A game of tag
During a two-week period beginning Monday (February 18) and running through March 4, NFL teams have the right to place a non-exclusive or an exclusive franchise tag on one of their players with an expiring contract in order to retain his rights.
With the non-exclusive franchise tag, a player must be offered a one-year contract based on the average of the non-exclusive franchise numbers at his position over the last five years and their percentage of the salary cap or 120% of his prior year’s salary (usually salary cap number), whichever is greater. This tag allows the player to negotiate with other NFL teams, but if he signs an offer sheet with another club, his team has five days to match the offer. If the offer is not matched, his team will receive two first-round picks as compensation from the signing team.
Under the exclusive franchise tag, a player will receive a one-year offer from his team that is the greater of the average of the top five salaries at his position once the restricted free agent signing period has ended (approximately April 19) or 120% of his prior year’s salary. A player cannot negotiate with other teams with the exclusive franchise tag.
Instead of being reserved for marquee players, the franchise tag has become a tool that restricts a team’s best free agent in a given year from entering the open market. Most teams opt to use the non-exclusive tag. A record twenty-one players were franchised in 2012, including six kickers and punters. These twenty-one designations were two more than were issued during the 2010 and 2011 seasons combined.
Below is a chart that contains the tentative 2013 non-exclusive franchise numbers according to NFL.com’s Ian Rapoport. The numbers can’t be finalized until the 2013 salary cap is set. The cap is projected to increase from $120.6 million to $121.1 million for the 2013 season.
Here’s a look at each team’s franchise tag situation by division.
Buffalo Bills: The Bills can’t afford to lose Jairus Byrd while they are revamping their secondary. Strong safety George Wilson and cornerback Terrence McGee were released last week. Byrd was named to his second Pro Bowl in 2012 and also received All Pro honors (first team Sporting News and second team Associated Press).

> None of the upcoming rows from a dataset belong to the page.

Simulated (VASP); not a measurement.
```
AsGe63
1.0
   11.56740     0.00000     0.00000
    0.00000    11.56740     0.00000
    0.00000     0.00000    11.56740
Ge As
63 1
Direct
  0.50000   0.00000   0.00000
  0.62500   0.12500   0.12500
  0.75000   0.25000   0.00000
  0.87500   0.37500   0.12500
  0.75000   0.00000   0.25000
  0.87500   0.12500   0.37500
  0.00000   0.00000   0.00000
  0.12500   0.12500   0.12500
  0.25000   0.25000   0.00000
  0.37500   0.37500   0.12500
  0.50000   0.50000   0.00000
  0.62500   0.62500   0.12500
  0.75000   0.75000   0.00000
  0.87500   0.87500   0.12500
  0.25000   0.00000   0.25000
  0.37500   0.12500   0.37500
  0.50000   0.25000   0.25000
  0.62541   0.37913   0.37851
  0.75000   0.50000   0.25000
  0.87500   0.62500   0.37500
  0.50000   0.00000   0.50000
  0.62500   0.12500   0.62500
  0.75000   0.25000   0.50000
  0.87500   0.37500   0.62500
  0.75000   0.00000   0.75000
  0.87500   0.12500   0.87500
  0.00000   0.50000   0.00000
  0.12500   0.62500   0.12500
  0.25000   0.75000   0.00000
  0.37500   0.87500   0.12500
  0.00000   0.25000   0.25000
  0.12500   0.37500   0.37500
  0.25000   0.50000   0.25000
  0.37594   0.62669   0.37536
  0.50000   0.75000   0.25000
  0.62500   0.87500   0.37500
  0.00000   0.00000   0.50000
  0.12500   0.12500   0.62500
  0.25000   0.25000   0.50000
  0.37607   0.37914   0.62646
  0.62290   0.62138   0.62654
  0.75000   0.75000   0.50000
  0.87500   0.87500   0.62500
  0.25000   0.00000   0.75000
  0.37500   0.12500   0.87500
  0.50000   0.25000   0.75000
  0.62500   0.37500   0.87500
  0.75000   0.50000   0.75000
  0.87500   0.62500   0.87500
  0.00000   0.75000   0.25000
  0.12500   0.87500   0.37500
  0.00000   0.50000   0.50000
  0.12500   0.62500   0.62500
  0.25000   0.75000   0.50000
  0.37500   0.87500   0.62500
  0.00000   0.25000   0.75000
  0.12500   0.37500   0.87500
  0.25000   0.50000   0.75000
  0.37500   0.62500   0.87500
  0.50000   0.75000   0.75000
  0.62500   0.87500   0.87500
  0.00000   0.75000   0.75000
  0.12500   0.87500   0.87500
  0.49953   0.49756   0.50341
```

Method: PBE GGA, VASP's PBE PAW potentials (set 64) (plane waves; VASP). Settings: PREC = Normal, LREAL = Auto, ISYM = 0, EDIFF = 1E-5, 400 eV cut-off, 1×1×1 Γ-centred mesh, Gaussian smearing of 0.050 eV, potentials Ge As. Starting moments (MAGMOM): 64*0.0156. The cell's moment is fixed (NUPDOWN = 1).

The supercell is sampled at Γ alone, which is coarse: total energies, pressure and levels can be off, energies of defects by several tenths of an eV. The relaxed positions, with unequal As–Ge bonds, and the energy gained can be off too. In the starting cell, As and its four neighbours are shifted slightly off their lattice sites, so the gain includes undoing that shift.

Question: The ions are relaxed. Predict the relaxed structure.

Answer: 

Miami Dolphins: There is conflicting information on whether the Dolphins could use their franchise tag on cornerback Sean Smith. The Miami Herald’s Armando Salguero reports that Smith wants to be paid like an upper echelon cornerback ($8 million to $10 million per year range). Smith could capitalize on his rare cornerback size (6-3, 218 lbs) on the open market. Left tackle Jake Long hasn’t played at an elite level in two years and wasn’t named to the Pro Bowl in 2012 for the first time in his five-year career. His franchise number is $15.36 million. The Dolphins can easily carry such a high figure because they are $43.5 million under the cap, which is the NFL’s third-most cap room.
Due to the high cost, Wes Welker could be playing elsewhere next season.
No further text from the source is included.